Swedish Institute of Computer Science
User-adaptive systems rely on modelling aspects of the user [Kobsa and Wahlster 1989]. There exists many approaches to user modelling, both knowledge-based and statistical. A common problem for all user modelling approaches is that they require boot-strapping. When the system is designed, the designers will not know how users will react to it and behave within it, and consequently, they cannot construct the appropriate ways for systems to adapt beforehand. In knowledge-based approaches to user modeling, the bootstrap problem appears as a serious design problem. The rules for adaptations cannot be formed or weighted unless the system has been put to test with users, and once in place, they will affect user behaviour so that they may no longer apply. This is what we have chosen to call the 'hen and egg problem' of bootstrapping system adaptivity.
The problem is to some extent overcome in purely statistically based systems such as collaborative filtering systems [Resnick and Varian 1997]. In a collaborative filtering system, there are no a priori rules for adaptations: instead, the system collects information about user behaviour for similar users, and aggregates this information in presenting recommendations to individuals. This turns the user modelling bootstrapping problem into one of selecting an aggregation algorithm with desireable machine learning properties [Breese et al. 1998]. But it does not entirely eliminate the hen and egg problem - it is instead turned into a run time problem. New recommenation systems give poor recommendations, which in turn causes users to stop trusting them, or even stop using them.
In this paper, we report an early study of a user-adaptive information filtering system that combines aspects of knowledge-based and statistically based user modelling in a way that allows for both design-time and run-time bootstrapping. This study is used as background for a discussion of appropriate methods for bootstrapping filter adaptivity.

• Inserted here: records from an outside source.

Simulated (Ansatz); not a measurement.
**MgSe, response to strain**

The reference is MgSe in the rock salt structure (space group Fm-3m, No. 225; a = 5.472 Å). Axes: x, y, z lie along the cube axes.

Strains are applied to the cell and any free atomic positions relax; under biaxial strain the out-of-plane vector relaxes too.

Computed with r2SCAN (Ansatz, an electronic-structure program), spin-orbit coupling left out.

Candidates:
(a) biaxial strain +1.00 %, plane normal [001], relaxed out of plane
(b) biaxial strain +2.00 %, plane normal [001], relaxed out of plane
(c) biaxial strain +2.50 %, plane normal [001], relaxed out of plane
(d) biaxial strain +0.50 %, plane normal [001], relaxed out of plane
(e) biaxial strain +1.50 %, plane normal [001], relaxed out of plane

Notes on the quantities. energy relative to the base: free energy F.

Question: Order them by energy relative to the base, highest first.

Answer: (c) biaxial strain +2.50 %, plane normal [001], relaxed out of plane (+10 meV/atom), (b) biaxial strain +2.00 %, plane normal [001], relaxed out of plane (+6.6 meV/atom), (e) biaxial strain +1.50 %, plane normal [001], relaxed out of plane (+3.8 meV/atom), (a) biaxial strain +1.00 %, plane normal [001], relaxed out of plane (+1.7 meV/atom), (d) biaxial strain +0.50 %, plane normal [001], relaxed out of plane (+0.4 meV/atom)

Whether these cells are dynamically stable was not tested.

In the EdInfo project, we have developed an approach to recommendation systems that aims at combining a knowledge-based approach to filtering with a collaborative/statistical approach [Waern et al. 1998, 1999]. The idea is to combine human expertise (an editor or information broker) with machine intelligence in order to achieve a high quality of the filtered information provided to the end user. The combination is achieved by using a keywords model for representing both users and filtered documents. Each user sets up a profile as a set of interesting terms, and documents are in the same way indexed by the editor with a set of interesting terms. A user recieves all documents for which at least one keyword fit.
Human expertise is used to select the set of keywords. This can be done while initializing the system, but will also be done during execution of the system. The set of keywords used in profiles and annotations is not fixed, but open to alteration by both end readers and editors. Machine intelligence is used to suggest changes to user profiles. The system maintains a candidate profile in terms of a vector associating weights to terms, which is used to provide suggestions to the user about how to improve on the current filter. (Details on the adaptation model and the underlying algorithms can be found in [Waern et al 1998].) In the next version of the system, machine intelligence will also be used to suggest keyword annotations to new documents to editors.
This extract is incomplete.